Hobbies have become somewhat of a status symbol, allowing people the ability to flex some creative muscle and pick up new skills beyond their 9-5 gig.
Food photography is a popular choice, thanks to bloggers and influencers and the like, showcasing their Sunday morning brunch on Instagram.
Keen for a piece of the pie? Here’s how to get creative with food photography at home.
Pick the perfect plate
Use plates and surrounding props that are all similar in tone and colour to your background. You want the food to remain the hero and not draw attention away from it.
Feel free to play with texture too, bringing in your best ceramic dishes, homemade painted backdrops, or beloved wooden servers.
Embrace natural light. It highlights the texture of food, and creates real and unique shadows which make the food look inviting and three dimensional.
To create beautiful contrast, try to shoot your dishes as close to your natural light source as possible (such as up against a window).
We eat with our eyes, so why not tell a story at the same time. You want to be able to set the scene and have your audience know what time of day it is (are you eating breakfast, lunch, or dinner?), what kind of meal is on the menu (is it fresh, deconstructed, or a little bit luxurious?), and what is the occasion (are you dining with friends, cooking a romantic meal, or packing the school lunches?).

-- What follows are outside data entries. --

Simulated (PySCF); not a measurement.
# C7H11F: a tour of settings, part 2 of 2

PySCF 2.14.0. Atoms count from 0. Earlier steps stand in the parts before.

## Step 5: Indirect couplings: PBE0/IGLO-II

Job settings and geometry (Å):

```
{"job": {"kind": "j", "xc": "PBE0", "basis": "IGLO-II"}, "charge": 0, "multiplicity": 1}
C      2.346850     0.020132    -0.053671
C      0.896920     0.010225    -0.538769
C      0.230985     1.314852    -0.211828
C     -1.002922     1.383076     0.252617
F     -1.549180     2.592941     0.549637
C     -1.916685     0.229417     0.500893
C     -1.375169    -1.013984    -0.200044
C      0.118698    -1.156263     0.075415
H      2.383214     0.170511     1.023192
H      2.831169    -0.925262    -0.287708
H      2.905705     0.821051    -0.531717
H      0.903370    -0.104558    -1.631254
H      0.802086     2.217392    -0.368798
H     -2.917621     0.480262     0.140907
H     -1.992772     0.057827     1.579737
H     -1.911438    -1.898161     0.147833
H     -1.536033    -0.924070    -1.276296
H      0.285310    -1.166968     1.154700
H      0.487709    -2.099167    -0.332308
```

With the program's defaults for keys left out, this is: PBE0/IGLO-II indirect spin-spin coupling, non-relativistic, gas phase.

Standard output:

All of the aforementioned can be brought to life via a little theatre; add a glass of wine and a candle to the frame, have multiple hands reaching for the grazing board to showcase the shared occasion, or scatter nuts and herbs because the meal is just that fresh.
I know it’s quite an investment for beginners, but if you have fabulous tech to work with, it makes a world of difference when it comes to the final image.
Trust yourself to take a step up from the iPhone and find a compact, lightweight, camera that will have you feeling like a content creator from inside your very own kitchen.